Vehicular Visible Light Positioning for Collision Avoidance and Platooning: A Survey

TL;DR

This survey reviews vehicular visible light positioning methods for collision avoidance and platooning, highlighting a new method that achieves cm-level accuracy and high update rates suitable for autonomous driving.

Contribution

It introduces a novel vehicular VLP method that outperforms existing techniques in accuracy and speed, advancing the state-of-the-art for vehicle localization.

Findings

The new VLP method achieves cm-level accuracy.

Simulation shows the method meets real-time localization requirements.

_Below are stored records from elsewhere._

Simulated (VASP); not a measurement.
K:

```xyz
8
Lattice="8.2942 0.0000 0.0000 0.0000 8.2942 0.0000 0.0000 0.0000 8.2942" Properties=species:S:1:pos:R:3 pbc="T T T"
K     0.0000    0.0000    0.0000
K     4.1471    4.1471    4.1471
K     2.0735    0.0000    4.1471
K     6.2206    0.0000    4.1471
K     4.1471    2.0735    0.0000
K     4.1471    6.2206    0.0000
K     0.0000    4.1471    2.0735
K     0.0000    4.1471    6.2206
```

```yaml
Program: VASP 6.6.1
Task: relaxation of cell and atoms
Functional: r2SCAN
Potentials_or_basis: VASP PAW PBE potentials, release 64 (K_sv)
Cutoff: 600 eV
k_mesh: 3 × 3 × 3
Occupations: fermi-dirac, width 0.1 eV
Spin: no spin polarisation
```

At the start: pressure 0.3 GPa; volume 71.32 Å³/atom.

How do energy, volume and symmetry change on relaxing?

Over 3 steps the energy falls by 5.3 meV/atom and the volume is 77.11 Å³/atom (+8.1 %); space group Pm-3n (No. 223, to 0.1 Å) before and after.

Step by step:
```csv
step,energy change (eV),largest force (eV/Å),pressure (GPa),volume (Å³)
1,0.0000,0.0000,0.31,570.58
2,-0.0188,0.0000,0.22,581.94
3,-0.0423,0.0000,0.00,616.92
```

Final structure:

Challenges for real-world deployment are discussed.

Abstract

Relative vehicle positioning methods can contribute to safer and more efficient autonomous driving by enabling collision avoidance and platooning applications. For full automation, these applications require cm-level positioning accuracy and greater than 50 Hz update rate. Since sensor-based methods (e.g., LIDAR, cameras) have not been able to reliably satisfy these requirements under all conditions so far, complementary methods are sought. Recently, positioning based on visible light communication signals from vehicle head/tail LED lights (VLP) has shown significant promise as a complementary method attaining cm-level accuracy and near-kHz rate in realistic driving scenarios. Vehicular VLP methods measure relative bearing (angle) or range (distance) of transmitters (i.e., head/tail lights) based on received signals from on-board photodiodes and estimate transmitter relative positions based on those measurements. In this survey, we first review existing vehicular VLP methods and propose a new method that advances the state-of-the-art in positioning performance. Next, we analyze the theoretical and simulated performance of all methods in realistic driving scenarios under challenging noise and weather conditions, real asymmetric light beam patterns and different vehicle dimensions and light placements. Our simulation results show that the newly proposed VLP method is the overall best performer, and can indeed satisfy the accuracy and rate requirements for localization in collision avoidance and platooning applications within practical constraints. Finally, we discuss remaining open challenges that are faced for the deployment of VLP solutions in the automotive sector and further research questions.